Chestertown, MD, March 20, 2006 — Washington College has announced the appointment of Donald A. McColl, associate professor of art, as the first Nancy L. Underwood Professor of Art History. The endowed professorship was established through a $1 million gift from Chestertown resident and friend of the College, John Underwood, on behalf of his late wife, Nancy L. Underwood, who took a life-long pleasure in the study of art and art history. The gift was matched by The Hodson Trust to create a $2 million endowment.
"We in the Department of Art are humbled that John and Nancy Underwood have seen fit to bestow such a gift on the College, and think it appropriate that the newly endowed chair in art is named for a woman," Dr. McColl said.
"It was Miss Peale—presumably Elizabeth Peale, the sister-in-law of Charles Willson Peale—who first taught drawing and painting at the College, soon after its founding; it was another woman, Constance Stuart Larrabee, who launched the Friends of the Arts, and led the way in giving art a permanent home at the College; and now, it's yet another woman, Nancy Underwood, whose generosity will ensure a bright future for our department, and most importantly the students in it, by helping to attract and retain faculty of the highest quality."
Dr. McColl joined the faculty of Washington College in 1997 after receiving his Ph.D. in art history from the University of Virginia, and completing postdoctoral study at Northwestern University, supported by the Social Sciences and Humanities Research Council of Canada. He holds a B.A. in art history and criticism from the University of Western Ontario (1986) and an M.A. in art history from Oberlin College (1992). His professional research focuses on the visual culture of northern Europe in the early modern period and on late antique/early Christian art and archaeology, and he is currently working on a book titled Troubled Waters: To See the Samaritan Woman in Reformation Europe.

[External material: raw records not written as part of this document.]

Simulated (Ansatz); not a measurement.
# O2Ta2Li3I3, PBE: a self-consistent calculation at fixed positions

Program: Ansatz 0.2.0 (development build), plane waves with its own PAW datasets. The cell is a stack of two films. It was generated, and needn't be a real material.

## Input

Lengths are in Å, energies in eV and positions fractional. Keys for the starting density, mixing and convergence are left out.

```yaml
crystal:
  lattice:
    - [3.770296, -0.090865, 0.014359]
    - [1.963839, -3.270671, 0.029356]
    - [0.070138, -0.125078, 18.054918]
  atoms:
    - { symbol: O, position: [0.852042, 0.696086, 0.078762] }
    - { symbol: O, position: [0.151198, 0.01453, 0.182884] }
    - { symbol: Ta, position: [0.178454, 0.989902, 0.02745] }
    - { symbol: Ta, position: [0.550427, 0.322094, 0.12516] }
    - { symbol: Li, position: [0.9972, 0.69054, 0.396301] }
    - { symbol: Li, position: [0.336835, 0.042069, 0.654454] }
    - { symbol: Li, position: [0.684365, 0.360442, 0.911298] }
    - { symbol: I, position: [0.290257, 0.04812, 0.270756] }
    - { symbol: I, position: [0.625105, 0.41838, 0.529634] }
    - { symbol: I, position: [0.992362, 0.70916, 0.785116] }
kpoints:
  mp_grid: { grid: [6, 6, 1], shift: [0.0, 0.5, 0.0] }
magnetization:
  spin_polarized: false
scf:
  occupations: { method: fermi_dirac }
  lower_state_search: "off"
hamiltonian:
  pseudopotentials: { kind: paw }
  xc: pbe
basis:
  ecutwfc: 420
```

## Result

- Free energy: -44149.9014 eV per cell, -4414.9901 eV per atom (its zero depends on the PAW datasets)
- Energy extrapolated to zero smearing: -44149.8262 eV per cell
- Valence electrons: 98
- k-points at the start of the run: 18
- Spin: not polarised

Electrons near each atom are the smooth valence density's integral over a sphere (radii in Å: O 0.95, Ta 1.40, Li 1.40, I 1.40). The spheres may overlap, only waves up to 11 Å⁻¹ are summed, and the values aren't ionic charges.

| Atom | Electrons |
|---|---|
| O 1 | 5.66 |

The recipient of numerous awards and fellowships, Dr. McColl was recently awarded a 2006 Summer Fellowship in Byzantine Studies at Harvard University's Dumbarton Oaks Library and Research Collection in Washington, DC. In 2000 he was honored with the Washington College Alumni Association Award for Distinguished Teaching. He and his wife, Ann, live in Chestertown where they are active in historic preservation.
Washington College is a private, independent college of liberal arts and sciences located in historic Chestertown on Maryland's Eastern Shore. Founded in 1782 under the patronage of George Washington, it was the first college chartered in the new nation.